I recently was able to interview for what would be my dream job, a mid level financial analysis managment position at a very well known and respected company that I have always wanted to work for. Unfortunately I didn’t get the position, and while I was told that it had nothing to do with this, I still wonder what I should have done in this situation.
This particular position involves lots of modeling in Excel, and while I believe my Excel chops are pretty darn good (I’m one of the “gurus” at a very large company, taught classes, etc) the company I was interviewing with wanted more detail I guess. After the interview was completed, the manager asked me to send into them electronically a couple of my financial models that I had done for my old company for them to see. I was rather taken aback, and said I’d have to get back to them on that, as they are all rather large (25 - 50MB +) and designed to be fed data from other live Databases (they are).
I really struggled whether to do this at all this for a few reasons:
a) It did seem to me a bit unethical to ask for what is proprietary information
b) the mechanics of moving these spreadsheets being that they were larger than what most corporate e-mail systems would take
c) since this in internal information, there were SEC issues and it was likely not to mean much out of context anyways
offset by:
d) The job was my dream job so I really wanted it
e) finally, my old company and this company were in no way competitors, and no way for the information to be in any way useful to them (one is a service company, one is mfg, and both in COMPLETELY seperate industries)
I also wondered if this was some kind of mental game for ethics. I thought about it long and hard, but what I ended up doing was taking these models, loaded bogus information into the inputs to clear out proprietary information, and then copy and pasted values the entire spreadsheet then sent it along.
Has anyone ever been in this position before? What would you have done?
Wouldn’t his have cleared out your formulas, thereby defeating the purpose? I ask because while interviewing for a position I was also asked to submit a financial model in Excel and cutting and pasting ruined my work. Luckily I was interviewing through a recruiter who caught it and I resubmitted.
I should mention that this was around 5 years ago so I may have screwed it up some other way and my memory may be faulty.
I would make sure your current employer doesn’t catch wind of this. I would imagine that you’ve signed a non-disclosure agreement with them at some point, and those can be pretty strict. Most companies have one, especially large companies. I know I would be toast if any document, code, or report that I created for my employer wound up in another company’s hands.

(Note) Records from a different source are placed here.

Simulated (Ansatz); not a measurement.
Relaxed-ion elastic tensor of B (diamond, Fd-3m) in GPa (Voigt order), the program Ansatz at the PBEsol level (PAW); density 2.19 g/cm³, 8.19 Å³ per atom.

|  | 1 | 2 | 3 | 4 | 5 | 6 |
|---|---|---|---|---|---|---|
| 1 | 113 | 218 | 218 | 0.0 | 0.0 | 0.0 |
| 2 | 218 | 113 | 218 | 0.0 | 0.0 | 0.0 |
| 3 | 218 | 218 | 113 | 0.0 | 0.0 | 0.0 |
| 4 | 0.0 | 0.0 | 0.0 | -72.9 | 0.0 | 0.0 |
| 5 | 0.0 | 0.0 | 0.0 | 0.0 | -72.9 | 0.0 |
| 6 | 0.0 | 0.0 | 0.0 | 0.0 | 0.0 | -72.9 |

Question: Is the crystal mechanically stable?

It makes sense for an interviewer to ask for some sort of sample or demonstration of your skills, but to ask specifically to see something you created for another company, presumably under an NDA? Totally inappropriate.
I wouldn’t have given it over because, as you said, it was proprietary information. The requestor would/should have understood that. Instead I would try to find a way to describe the features in some detail, what it does, where it gets the information etc and the thought process that spawned the creation. Also, because they wouldn’t be able to see it work properly anyway you run into the taboo of letting someone see unfinished work. I’ve had this bite me in the butt more than once within my organization. My Excel gizmos needed to access information on a network drive that was unavailable to the muck-a-muck who wanted to see the thing work. His determination: it doesn’t work, give the project to someone else.
Its always nice to get something for free, which is what that interviewer has done. Will he ask you to bring clients along next? Something stinks about this whole thing.
btw- Have you wondered as to whether or not it was an Ethics question instead of an Excel question? Perhaps they have proprietary programs that they’d have you working on that they might not like to see given out during job interviews that you might have in say five or so years from now…?
I consider it unethical of the interviewer to ask for data or work product from another company. You got rid of the private data, but the formulas themselves are work product paid for and owned by your current employer. No interviewer has the right to be sent that, IMO. I agree wih those above who have suggested that this was an ethical, not a technical, question.
That’s exactly what it was. The man knew what he was asking and was more interested in your response than in getting the “example of your work” (which as you know, is not actually your property). A firm “No sir, I can not supply you with that information” would have been the appropriate response.
IMO, the interviewer should have asked you to describe a complex spreadsheet you designed if they really wanted to find out if you know as much about Excel as they think you should. Assuming the interviewer knows Excel, that should be adequate to find out if you are bluffing or ignorant. I’ve asked that in interviews and it works great. Anyone who knows enough to describe the describe the process can build the spreadsheet. I agree with the posters who say this sounds like an ethics quiz, unless the interviewer is stupid or dishonest.
Thanks for all your responses. I have to say I’m still not sure what this was… but thanks for the thoughts.
I actually had some public examples of my work with me, as well as throughly described the processes behind their creation during the in-person interview. Since I manage people, I believe that they were concerned I was riding off other work.
I actually thought this, and protested upon the request. I even followed up with the interviewer’s boss, specifically with my ethics concerns, after the interview whom I also talked with regarding my concerns and my disinclination to provide it. He assured me they really just had technical abilities concerns. I told them I would provide samples of the work with ** no formulas or source detail **, but with detail descriptions regarding it’s construction. Since the output was 3 - report GAAP financials (Balance sheet, Cash Flows, Inc Statement) it is public domain formatting.
If they really wanted to take it that far with headgames regarding ethics, I guess it was a Kobiyashi Maru anyway.